Sunday, July 24, 2011

Thanks for Sebadoh Kurt, I Would've Owed You One.

The most important thing Nirvana gave me was an appreciation for noise. I was given a dubbed copy of Bleach as an 11 year old boy and I liked it. It wasn't the fastest or loudest thing I had ever heard. There weren't Valkyrie-wail falsettos or face-melting guitar licks, but it was the noisiest record I had ever heard and I liked it, I liked it a lot. I wanted more of it. I wanted to find other bands that were noisy as shit, bands that didn't care about state-of-the-art studios and clean production. I was never going to find a band that sounded like Nirvana, I know that now, but I found bands that felt the same, and of the bunch, Sebadoh was the best.

Sonic Youth was probably the most auteur, Dinosaur Jr. was certainly the loudest, Guided By Voices was by far the most prolific, Pavement was the most accessible, and The Jon Spencer Blues Explosion was without a doubt the most humorous, but Sebadoh was the best.

I bought my first Sebadoh album in 1994 when I still had a subscription to Rolling Stone and still had faith in the music media. I can't remember who reviewed the record, what rating it was given, or what was said about the album, but something in the review must've hit home because I went out and bought Bakesale right away. By the time I got through "Magnet's Coil", I was convinced this was one of the best albums I would ever own. After hearing "Soul and Fire" from 1993's Bubble and Scrape, I knew that Sebadoh was one of the best bands that I would ever listen to.

I still think all of bands that Bleach led me to are great. I listen to Crooked Rain, Crooked Rain and Bee Thousand on a pretty normal basis. Dinosaur Jr. can still make me smile when I'm in the right mood. JSBE's salacious post-rock, non-blues can still easily be the life of the party, and Sonic Youth is, well, for me, Sonic Youth hasn't aged as well as the others, but it's still hard to argue with Daydream Nation. But when I listen to these bands now, something's different. When I first heard each one of these bands, their sonic commonalities sounded like a state of being. And with the exception of GBV, when I listen to them now, it sounds more like, I don't want to say contrived, but maybe a little less-than-natural. Now, it sounds less like a state of being and more like a statement of cool. Not necessarily schtick or gimmick, more like a way to seem legit; like a way to seem more creative without having to be more creative, and that cheapens the records a bit. It's a super teeny tiny bit, certainly not enough for me to dislike or discredit the bands or the records. They're all good and some are great, but for the most part, the sound, or at least the impact it has on me has degraded. But not with Sebadoh. If anything, every time I listen to Sebadoh these days, I'm a little more convinced of Lou Barlow's brilliance.

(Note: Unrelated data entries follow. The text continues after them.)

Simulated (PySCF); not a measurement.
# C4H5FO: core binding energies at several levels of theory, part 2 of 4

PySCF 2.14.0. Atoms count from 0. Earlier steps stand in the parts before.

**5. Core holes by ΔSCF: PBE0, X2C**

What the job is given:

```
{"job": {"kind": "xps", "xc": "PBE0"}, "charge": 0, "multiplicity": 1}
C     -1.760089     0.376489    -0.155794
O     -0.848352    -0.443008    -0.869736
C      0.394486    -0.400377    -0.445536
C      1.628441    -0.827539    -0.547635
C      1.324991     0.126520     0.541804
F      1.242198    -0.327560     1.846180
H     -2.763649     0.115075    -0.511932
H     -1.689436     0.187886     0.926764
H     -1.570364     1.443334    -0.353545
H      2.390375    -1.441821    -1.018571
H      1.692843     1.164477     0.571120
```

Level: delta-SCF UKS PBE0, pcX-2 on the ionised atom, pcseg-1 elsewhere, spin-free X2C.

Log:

For Lou Barlow and and the rest of Sebadoh (with the exception of Eric Gaffney, but the Lou Vs. Eric story is almost an entire blog on its own), the "sound" of the records was never important. The albums were recorded in low fidelity, but the songs were never lo-fi. Lou Barlow didn't revel in it. Lou Barlow never even acknowledged it. It wasn't an ideology, it wasn't an artistic statement, it was just reality, it was just the way the records sounded.

Lou Barlow's songs were never a response to being in a noisy band. If anything, Sebadoh was a noisy band in spite of how utterly brilliant Lou Barlow's songs were. His songs ache. They drip honesty. They're romantic, bitter, irreverent, hopeful. They're 3 minute examinations of the vulnerability of man, exposing, chronicling, celebrating, lamenting the human condition.

Lou Barlow can do fun ("Rebound", "Good Things"). He can do scathing ("The Freed Pig"). He can do bitter ("Cliche"), and he's amazing at reflective ("Spoiled"), but his best songs are love songs. Listen to either version of "Brand New Love", "Vampire", "Soul and Fire", "Magnet's Coil", "Think (Let Tomorrow Bee)", "Willing to Wait", "Together or Alone", or "On Fire" and you'll understand everything. I may be a inept romantic, but above everything else, I think everyone truly wants to love and to be loved. Love songs are the ones with the real power to change the world, and Lou Barlow has written some of the most enduring, honest, and heartbreaking love songs of the last 30 years. At their core, his songs are these stark, unadorned, sometimes bleak, always beautiful love songs that should move even the heaviest heart.

And that should be enough, but when you take into account the way these songs are presented, amazing becomes genius. Lou Barlow used the "lo-fi" aesthetic to propel Sebadoh's sound into an entirely different stratosphere than all of the other bands I earlier mentioned. The thick-as-mud distortion in the chorus of the Smash Your Head on the Punk Rock version of "Brand New Love", or the way "Soul and Fire" alternates between quiet-and-clean and loud-and-chaotic, or how the sparse treble of "Together or Alone" can give way to warm, heavy hum without warning or seam are the reasons why Sebadoh was better than everyone else.

Lou Barlow never used noise to justify his songs, he used as a way to increase dynamic tension in them. He used noise to exemplify feeling. He used is to punctuate ideas. He used it create juxtaposition, he used it to notate opposition. He used it to drive home his point.

Lou Barlow's songs weren't defined by noise, they were clarified through it. He never used it as a crutch or as a disclaimer, he used it as a sonic windrose. He wrote songs for Sebadoh that were inherently universal and used noise not to characterize them but to explain them. Noise didn't make Sebadoh, it just made them more awesome. 15 year old Brandon may be as big an idiot as 32 year old Brandon is, but he most certainly got two things right: Amanda's a solid lady-friend, and Sebadoh is one of the best bands anyone will ever listen to.